Stream Tool

The Stream tool allows you to run a Streaming Expressions in Solr and see the results from the command line. It is very similar to the Stream Screen, but is part of the bin/solr CLI. Being a CLI, you can pipe content into it similar to other Unix style tools, as well as run actually RUN many kinds of expressions locally as well.

The Stream Tool is classified as "experimental". It may change in backwards-incompatible ways as it evolves to cover additional functionality.

To run it, open a terminal and enter:

$ bin/solr stream --header -c techproducts --delimiter=\| 'search(techproducts,q="name:memory",fl="name,price")'

This will run the provided streaming expression on the techproducts collection on your local Solr and produce:

name|price
CORSAIR  XMS 2GB (2 x 1GB) 184-Pin DDR SDRAM Unbuffered DDR 400 (PC 3200) Dual Channel Kit System Memory - Retail|185.0
CORSAIR ValueSelect 1GB 184-Pin DDR SDRAM Unbuffered DDR 400 (PC 3200) System Memory - Retail|74.99
A-DATA V-Series 1GB 184-Pin DDR SDRAM Unbuffered DDR 400 (PC 3200) System Memory - OEM|
Notice how we used the pipe character (|) as the delimiter? It required a backslash for escaping it so it wouldn’t be treated as a pipe within the shell script.

You can also specify a file with the suffix .expr containing your streaming expression. This is useful for longer expressions or if you are experiencing shell character-escaping issues with your expression.

Assuming you have create the file stream.expr with the contents:

# Stream a search

search(
  techproducts,
  q="name:memory",
  fl="name,price",
  sort="price desc"
)

Then you can run it on the Solr collection techproducts, specifying you want a header row:

$ bin/solr stream --header -c techproducts stream.expr

And this will produce:

name   price
CORSAIR  XMS 2GB (2 x 1GB) 184-Pin DDR SDRAM Unbuffered DDR 400 (PC 3200) Dual Channel Kit System Memory - Retail   185.0
CORSAIR ValueSelect 1GB 184-Pin DDR SDRAM Unbuffered DDR 400 (PC 3200) System Memory - Retail   74.99
A-DATA V-Series 1GB 184-Pin DDR SDRAM Unbuffered DDR 400 (PC 3200) System Memory - OEM

Using the bin/solr stream Tool

To use the tool you need to provide the streaming expression either inline as the last argument, or provide a file ending in .expr that contains the expression.

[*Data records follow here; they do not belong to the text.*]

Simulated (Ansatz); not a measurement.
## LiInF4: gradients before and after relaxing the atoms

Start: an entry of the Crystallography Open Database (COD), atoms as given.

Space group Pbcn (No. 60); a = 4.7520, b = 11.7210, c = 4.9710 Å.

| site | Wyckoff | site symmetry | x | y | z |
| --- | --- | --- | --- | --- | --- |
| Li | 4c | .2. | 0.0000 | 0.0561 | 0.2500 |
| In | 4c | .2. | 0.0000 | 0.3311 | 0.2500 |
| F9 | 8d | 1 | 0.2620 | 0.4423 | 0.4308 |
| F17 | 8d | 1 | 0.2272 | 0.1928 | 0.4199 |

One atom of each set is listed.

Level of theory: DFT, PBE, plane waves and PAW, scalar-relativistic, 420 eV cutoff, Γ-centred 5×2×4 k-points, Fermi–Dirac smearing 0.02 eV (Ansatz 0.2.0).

The --help (or simply -h) option will output information on its usage (i.e., bin/solr stream --help):

usage: bin/solr stream [--array-delimiter <CHARACTER>] [-c <NAME>] [--delimiter <CHARACTER>] [-e <ENVIRONMENT>] [-f
       <FIELDS>] [-h] [--header] [-s <HOST>] [-u <credentials>] [-v] [-z <HOST>]

List of options:
    --array-delimiter <CHARACTER>   The delimiter multi-valued fields. Default to using a pipe (|) delimiter.
 -c,--name <NAME>                   Name of the specific collection to execute expression on if the execution is set
                                    to 'remote'. Required for 'remote' execution environment.
    --delimiter <CHARACTER>         The output delimiter. Default to using three spaces.
 -e,--execution <ENVIRONMENT>       Execution environment is either 'local' (i.e CLI process) or via a 'remote' Solr
                                    server. Default environment is 'remote'.
 -f,--fields <FIELDS>               The fields in the tuples to output. Defaults to fields in the first tuple of result
                                    set.
 -h,--help                          Print this message.
    --header                        Specify to include a header line.
 -s,--solr-url <HOST>               Base Solr URL, which can be used to determine the zk-host if that's not known;
                                    defaults to: http://localhost:8983.
 -u,--credentials <credentials>     Credentials in the format username:password. Example: --credentials solr:SolrRocks
 -v,--verbose                       Enable verbose command output.
 -z,--zk-host <HOST>                Zookeeper connection string; unnecessary if ZK_HOST is defined in solr.in.sh;
                                    otherwise, defaults to localhost:9983.

Examples Using bin/solr stream

There are several ways to use bin/solr stream. This section presents several examples.

Executing Expression Locally

Streaming Expressions by default are executed in the Solr cluster. However there are use cases where you want to interact with data in your local environment, or even run a streaming expression independent of Solr.

The Stream Tool allows you to specify --execution local to process the expression in the Solr CLI’s JVM.

However, "local" processing does not imply a networking sandbox. Many streaming expressions, such as search and update, will make network requests to remote Solr nodes if configured to do so, even in "local" execution mode.

Assuming you have create the file load_data.expr with the contents:

# Index CSV File

update(
  gettingstarted,
  parseCSV(
    cat(./example/exampledocs/books.csv, maxLines=2)
  )
)

Running this expression will read in the local file and send the first two lines to the collection gettingstarted.

Want to send data to a remote Solr? pass in --solr-url http://solr.remote:8983.
$ bin/solr stream --execution local --header load_data.expr

The StreamTool adds some Streaming Expressions specifically for local use:

  • stdin() lets you pipe data directly into the streaming expression.

  • cat() that allows you to read ANY file on your local system. This is different from the cat operator that runs in Solr that only accesses $SOLR_HOME/userfiles/.

Caveats:

  • You don’t get to use any of the parallelization support that is available when you run the expression on the cluster.

  • Anything that requires Solr internals access won’t work with the --execution local context.

Piping data to an expression

Index a CSV file into gettingstarted collection.

$ cat example/exampledocs/books.csv | bin/solr stream -e local 'update(gettingstarted,parseCSV(stdin()))'

Variable interpolation

You can do variable interpolation via having $1, $2 etc in your streaming expression, and then passing those values as arguments.

$ bin/solr stream -c techproducts 'echo("$1")' "Hello World"
Hello World

This also works when using .expr files.